Letter Re: Barter Coins

Dear Mr. Latimer, I am trying to build a barter collection of coins. I would like to know if the coins need to be all pre-1965, and if so, do they need to be “new” coins or can old coins that have a readable date on them be used? I bought a set of 2014 1oz Silver American Eagle coins. I think they are supposed to have the same silver content as the pre-1965 coins. Are these okay or should I get rid of them? I also (about 15-20 years ago) bought commemorative bars and round Christmas, Easter, and other celebration items. Are any of these any good? Thank You for any help you can give me. I am trying to do what I can to prepare us, even though I have a dis-interested husband. Sincerely, D.H.

JWR Replies: Your silver American Eagles, rounds and various silver bars are almost certainly .999 fine silver and were made in 1 Troy ounce increments (only rarely 1/2 ounce.) Those are too soft to use as circulating coinage. (They wear too quickly.)

Pre-1965 dimes, quarters, and halves are 90% silver and have a hardener added, in order to hold up to the rigors of circulation. They are also made in odd fractional weights. For example, a silver quarter weighs 6.25 grams.

For details on U.S. silver coin specifications, see: http://www.coinflation.com/silver_coin_values.html .

Print those specifications out for your barter reference binder. Everything that you have thusfar is fine for barter, including “worn” coins. However, my preference for barter is pre-1965 silver quarters, since they are so widely recognized and trusted.

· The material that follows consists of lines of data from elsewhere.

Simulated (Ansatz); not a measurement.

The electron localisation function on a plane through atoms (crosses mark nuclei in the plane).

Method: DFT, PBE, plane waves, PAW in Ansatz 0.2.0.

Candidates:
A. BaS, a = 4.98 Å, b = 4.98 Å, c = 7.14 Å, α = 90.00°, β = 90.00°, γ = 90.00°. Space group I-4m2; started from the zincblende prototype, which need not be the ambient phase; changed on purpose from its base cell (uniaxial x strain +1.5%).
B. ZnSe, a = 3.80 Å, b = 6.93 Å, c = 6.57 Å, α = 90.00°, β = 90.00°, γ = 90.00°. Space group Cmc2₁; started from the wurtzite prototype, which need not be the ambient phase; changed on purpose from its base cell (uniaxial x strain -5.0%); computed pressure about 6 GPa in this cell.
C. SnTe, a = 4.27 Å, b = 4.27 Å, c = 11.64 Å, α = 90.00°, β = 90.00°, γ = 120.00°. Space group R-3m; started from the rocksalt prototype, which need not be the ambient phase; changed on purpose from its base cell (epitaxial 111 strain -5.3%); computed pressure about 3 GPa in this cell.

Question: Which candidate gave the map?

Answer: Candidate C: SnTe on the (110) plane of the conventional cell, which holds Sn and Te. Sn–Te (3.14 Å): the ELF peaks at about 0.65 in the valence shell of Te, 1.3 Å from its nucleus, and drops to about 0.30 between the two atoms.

HJL Adds: I also like dimes for barter. If you are bartering silver coins for goods, for smaller items you don’t want to be limited by the inability to “make change”. For example, if the item you want costs two silver dimes and all you have is a silver quarter, the new price will be a silver quarter. Quarters are certainly the most recognized, and the bulk of your junk silver should probably consist of quarters, but larger and smaller denominations can help the barter process along.